Blur Image Background
Get the portrait-mode look after the fact: AI finds the subject, the background gets a smooth adjustable blur, and the subject stays tack sharp. Processed entirely on your device.
Privacy-first: every image is processed locally in your browser. Nothing is uploaded, stored or transmitted to any server.
Portrait mode, applied later
Phone portrait mode blurs the background at capture time — but the best shot is often the one taken without it. Here the same subject/background separation happens after the fact: a segmentation model isolates the person or object, only the background is blurred, and a strength slider takes it from a subtle depth cue to a full creamy bokeh-style blur.
Blur that respects your privacy twice
A blurred background is itself a privacy feature — it hides the messy room, the office whiteboard, the street you live on — and doing it locally means the sharp original never gets uploaded anywhere either. If the automatic mask clips an ear or keeps a stray shoulder, the Restore and Erase brushes fix the boundary before you export as JPG, PNG or WebP.
Frequently asked questions
- Is my photo uploaded to remove the background?
- No. The AI model runs inside your browser using WebAssembly — inference happens on your own device. The only thing ever downloaded is the model itself (once); nothing is ever uploaded.
- Why does the first run download ~55 MB?
- That download is the neural network itself (the ISNet segmentation model plus its runtime). Cloud tools keep the model on their servers — which is exactly why they need your photo. Running it locally means fetching the model once; your browser caches it, so later runs start instantly and even work offline.
- How do I get a transparent background?
- Transparent is the default. After the AI cuts out the subject, download as PNG or WebP — both keep full transparency.
- Can I blur the background instead of removing it?
- Yes. Switch the background to “Blur” and adjust the strength for a portrait-style effect, or pick “Color” for a clean studio look — handy for profile photos and product shots.

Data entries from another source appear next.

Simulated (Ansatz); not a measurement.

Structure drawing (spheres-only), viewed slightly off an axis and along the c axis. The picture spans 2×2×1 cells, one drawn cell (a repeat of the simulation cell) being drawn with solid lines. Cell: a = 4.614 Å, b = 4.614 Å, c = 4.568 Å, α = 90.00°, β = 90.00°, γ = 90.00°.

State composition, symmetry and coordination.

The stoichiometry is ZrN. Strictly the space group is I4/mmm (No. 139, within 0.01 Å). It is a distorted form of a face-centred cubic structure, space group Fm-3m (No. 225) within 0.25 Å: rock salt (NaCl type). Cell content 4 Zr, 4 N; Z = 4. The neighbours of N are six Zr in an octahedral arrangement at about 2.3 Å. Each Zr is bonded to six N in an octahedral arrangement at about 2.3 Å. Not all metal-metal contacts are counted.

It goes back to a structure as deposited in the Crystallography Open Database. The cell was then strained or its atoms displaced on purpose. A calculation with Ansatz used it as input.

- What if the AI misses part of the subject?
- Use the touch-up brushes: Restore paints back anything the AI removed, Erase cleans up leftovers. Edge smoothing softens the cutout line, and you can always reset to the AI result.
- Which photos work best?
- Clear subjects — people, products, animals — on reasonably distinct backgrounds. The “High” model handles tricky details like hair better at the cost of a bigger one-time download.